NRCPD mark 40 year milestone since CACDP established the first register of interpreters.

04 January 2022


This week, we are marking the highly significant milestone of 40 years since CACDP (now Signature) established the first register of sign language interpreters in 1982.

112 DWEB qualification holders became founder members of the Register of Interpreters and 9 CACDP qualified interpreters joined them later that year. Only one registrant who was a member in 1982 is still on the NRCPD registers to this day and this is Sister Maria McCready.

The register offered, for the first time, a reliable standard of competence and choice of qualified sign language interpreters. This was followed in later years by registers for Sign Language Translators, Interpreters for Deafblind People, Lipspeakers, Speech to Text Reporters and Notetakers. In 2009 Signature set up NRCPD to run the registers (as part of Signature). NRCPD took on the registers and the regulatory responsibilities when it was established as its own charity in 2017.

So at the same time, we congratulate Signature on their 40th anniversary as a charity. The driving force behind the first register of interpreters was Stewart Simpson OBE, the founder of CACDP. He fiercely believed that deaf people had the right to the best possible communication no matter their method of communication and had total conviction in the need to improve communication between deaf and hearing people.
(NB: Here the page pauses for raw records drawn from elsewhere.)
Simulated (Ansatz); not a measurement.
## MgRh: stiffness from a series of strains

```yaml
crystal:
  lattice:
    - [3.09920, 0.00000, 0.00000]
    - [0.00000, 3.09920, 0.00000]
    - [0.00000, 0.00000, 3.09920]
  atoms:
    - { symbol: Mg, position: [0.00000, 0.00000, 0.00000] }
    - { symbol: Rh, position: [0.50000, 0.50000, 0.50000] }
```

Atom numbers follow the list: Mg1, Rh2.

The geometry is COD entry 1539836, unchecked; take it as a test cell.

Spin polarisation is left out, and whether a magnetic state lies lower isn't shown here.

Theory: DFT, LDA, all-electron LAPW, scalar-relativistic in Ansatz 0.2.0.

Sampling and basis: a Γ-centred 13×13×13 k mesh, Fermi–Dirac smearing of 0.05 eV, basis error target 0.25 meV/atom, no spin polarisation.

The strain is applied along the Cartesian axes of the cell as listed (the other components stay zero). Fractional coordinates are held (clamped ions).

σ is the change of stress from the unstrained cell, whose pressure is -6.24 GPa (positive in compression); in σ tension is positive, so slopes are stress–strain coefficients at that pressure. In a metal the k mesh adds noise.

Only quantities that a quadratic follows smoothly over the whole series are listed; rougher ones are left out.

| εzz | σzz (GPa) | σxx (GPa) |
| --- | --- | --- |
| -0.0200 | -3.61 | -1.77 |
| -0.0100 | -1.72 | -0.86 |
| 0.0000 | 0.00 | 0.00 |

The registers for all the language service professionals developed over the years from the promising early start for interpreters in 1982, through decades of hard work and dedication from those in CACDP, and those who worked with them, as new registers were added. As the inheritor of that legacy, NRCPD recognises the commitment of them all, celebrates this 40-year anniversary and looks forwarding to growing more registration categories and to helping develop those professions, ultimately to build better inclusion for Deaf and Deafblind people.